It really depends, but from what you're describing (and if you're not exaggerating) it might indeed be a bit much.

I've found with all the craze in Refactoring in Agile technology people are highly adverse to methods that are longer than a few lines of code and classes that have more than a few methods. In this methodology you can easily run into scenarios you describe. I'm not a fan of this for precisely the reasons you mention. While it might be easier to test such a system and it 'follows current agile standards' in many cases the code is a bitch to understand, follow and actually debug.

Abstraction is a good thing but too much quickly becomes a problem <s>...
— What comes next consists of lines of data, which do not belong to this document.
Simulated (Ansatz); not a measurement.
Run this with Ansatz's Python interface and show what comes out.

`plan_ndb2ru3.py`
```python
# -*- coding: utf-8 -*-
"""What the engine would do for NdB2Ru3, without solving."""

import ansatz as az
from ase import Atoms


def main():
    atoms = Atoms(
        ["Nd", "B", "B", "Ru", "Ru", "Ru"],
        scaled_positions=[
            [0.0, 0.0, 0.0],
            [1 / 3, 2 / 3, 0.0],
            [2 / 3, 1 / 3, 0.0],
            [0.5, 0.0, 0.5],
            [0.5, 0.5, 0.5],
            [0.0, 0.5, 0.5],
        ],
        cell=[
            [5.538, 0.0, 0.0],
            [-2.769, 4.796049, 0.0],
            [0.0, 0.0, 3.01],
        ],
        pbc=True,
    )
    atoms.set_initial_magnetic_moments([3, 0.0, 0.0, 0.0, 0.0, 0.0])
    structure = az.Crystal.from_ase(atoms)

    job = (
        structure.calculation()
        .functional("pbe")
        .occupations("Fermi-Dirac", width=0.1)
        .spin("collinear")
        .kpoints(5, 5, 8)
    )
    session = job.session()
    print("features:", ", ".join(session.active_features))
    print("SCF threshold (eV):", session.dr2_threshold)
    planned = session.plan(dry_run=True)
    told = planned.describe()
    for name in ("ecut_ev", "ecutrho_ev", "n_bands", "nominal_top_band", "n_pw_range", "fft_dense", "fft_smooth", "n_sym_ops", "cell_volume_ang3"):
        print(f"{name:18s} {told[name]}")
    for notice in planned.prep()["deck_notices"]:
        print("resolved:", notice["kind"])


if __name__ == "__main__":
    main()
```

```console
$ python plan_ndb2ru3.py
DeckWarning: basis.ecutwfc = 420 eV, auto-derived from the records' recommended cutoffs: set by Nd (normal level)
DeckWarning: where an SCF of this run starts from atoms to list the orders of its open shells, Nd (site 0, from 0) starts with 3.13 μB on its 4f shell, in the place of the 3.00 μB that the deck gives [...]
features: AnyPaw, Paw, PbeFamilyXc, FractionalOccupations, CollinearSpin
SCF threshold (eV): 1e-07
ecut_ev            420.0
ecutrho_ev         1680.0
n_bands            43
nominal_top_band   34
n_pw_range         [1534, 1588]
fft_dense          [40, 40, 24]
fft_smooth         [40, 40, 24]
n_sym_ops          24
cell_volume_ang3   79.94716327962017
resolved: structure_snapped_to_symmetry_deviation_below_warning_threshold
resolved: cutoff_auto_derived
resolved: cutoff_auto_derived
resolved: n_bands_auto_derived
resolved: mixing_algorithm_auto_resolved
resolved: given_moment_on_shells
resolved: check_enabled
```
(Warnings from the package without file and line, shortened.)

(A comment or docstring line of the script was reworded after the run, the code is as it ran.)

As Bonnie mentioned I also agree that a good business layer should limit the levels that you walk through in a debug cycle. In my business layers a typical step through all the way to data access is:

GUI Code (web or winform)
Application Business Object (could be potentially multiple steps here)
Base business object code for high level data access
DAL code for low level data access

In all of this typically 4 files would be open (although actual method steps may be deeper). Now obviously your application logic in GUI and Application logic can and often is more complex, but still it shouldn't be too deep because generally speaking most application level logic is not highly reusable or abstractable. If you abstract too much of it it's often never used <s>...

But again, it all depends on the complexity of the application.

Another thing to remember is that if you can you should possibly remove your business and data layer projects, so that you don't step into that code. These libraries should throw errors or results back to your Application layer and so there's really no need to step through this code unless you are the architect of that code... This should reduce the complexity significantly.

Hope this helps,

+++ Rick ---



>I am doing some maintenance on an ASP.NET app. The app is split into 3 tiers and is extremely object-oriented. I wanted to see the logic used when added line items to a detail section, so I set a breakpoint in the Page_Load event. To help understand the flow, I closed all open documents in my IDE except for this webform and its code page.
>
>About 250 Step Into's later, I hit my first call to the DAL. There are now about 40 files open that I had to step through. There's no real magic going on here... just a simple call to the database and displaying records. It probably could have been done in under 50 lines. I still haven't answered my initial question.
>
>Is a situation like this normal in the real world, or did the developer before me have way too much time on his hands to program (and not enough to document)?
>
>When does sophisticated and powerful code cross the "not easy to maintain" line?
>
>I usually try not to criticize other people's code as I know I have a lot to learn yet, and I have learned a lot from this previous developer, but I have spent way too much time trying to fix a few small issues.